According to many beef producers, choosing the method to sell cattle was based on economies of scale, convenience, expertise and assurance the sale price would be paid.
For some, it was the convenience of the saleyards, for others the online auction system; still others sold direct to processors.
Jeanette Commins, Swifts Creek, said selling across a few different methods was a risk management strategy.
Chris and Jeanette Commins turn off 900 steers annually. Most of the cattle are sold in January and February to meet the grid of a processor’s pasture assured program. Their remaining steers were sold through the high country autumn calf sales.
A few cattle were sold direct as value-added meat packs, through a farmers’ market in Melbourne.
“We forward sell to a processor at an agreed price and sell through the mountain calf sales at market value,” Ms Commins said. “The best value for money strategy is selling direct to customers, but it’s not a dollar value. It’s the experience of determining the value chain and makes up a large part of our knowledge.”

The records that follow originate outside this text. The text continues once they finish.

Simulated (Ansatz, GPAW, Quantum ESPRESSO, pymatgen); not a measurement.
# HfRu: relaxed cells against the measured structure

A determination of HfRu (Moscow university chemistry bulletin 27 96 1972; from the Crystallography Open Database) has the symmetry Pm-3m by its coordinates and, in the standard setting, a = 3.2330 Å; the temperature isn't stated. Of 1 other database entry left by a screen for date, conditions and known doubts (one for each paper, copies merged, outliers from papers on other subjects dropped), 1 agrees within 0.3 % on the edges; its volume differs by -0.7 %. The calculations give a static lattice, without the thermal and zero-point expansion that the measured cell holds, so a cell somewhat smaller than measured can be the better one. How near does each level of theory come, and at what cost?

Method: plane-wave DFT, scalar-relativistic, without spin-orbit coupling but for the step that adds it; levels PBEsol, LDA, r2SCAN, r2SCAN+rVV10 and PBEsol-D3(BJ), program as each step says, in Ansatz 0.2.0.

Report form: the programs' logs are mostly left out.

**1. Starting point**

The George Adams Corporation, with properties on Melbourne’s northern boundary, sell cattle through the Pakenham saleyards twice a year, turning off 800 weaners. The decision of when to sell – at eight to 10 months-old or at 12-14 months-old – was based on the market and season.
“It all depends on what’s happening in the market at the time and what’s happening on the property,” manager Jack Dowell said.
Crooked Rivers’ Murray Gibbs agreed: “If the season’s favourable, I sell 15 month-old steers at 400kg, grown steers and fat heifers 420-460kg. If the season’s poor, I sell weaners.”
“The saleyards system is convenient, competitive and favourable,” he said.
Other producers used the saleyards as a buying location. Waratah Bay’s Brad Gale breeds steers to meet a processor’s pasture assured program and purchased extra steers at the saleyards during spring.
His sales and purchases are facilitated by a livestock agent.
“He books the cattle in and negotiates the best price and comes out on the day the cattle are sold,” Mr Gale said. “He also knows the specifications of cattle I want to buy, so he spends the time I don’t have looking at livestock and negotiates the best price.
“He saves me a job and he should have his finger on the pulse, knowing what quantities and quality I want and the prices I’m prepared to pay.”
Feedlot owner Ray Perryman, Tocumwal, NSW, turns over 2000 cattle per year and only buys out of the saleyards.
“It’s where you get the range, the numbers of cattle and the competitive price,” he said.
He backgrounded cattle that, when it came to sell, meet specific criteria negotiated on his behalf by a livestock agent, with an abattoir.
Processors on the other hand, dealing with large numbers of older cattle finished to specifications, preferred to buy out of the paddock.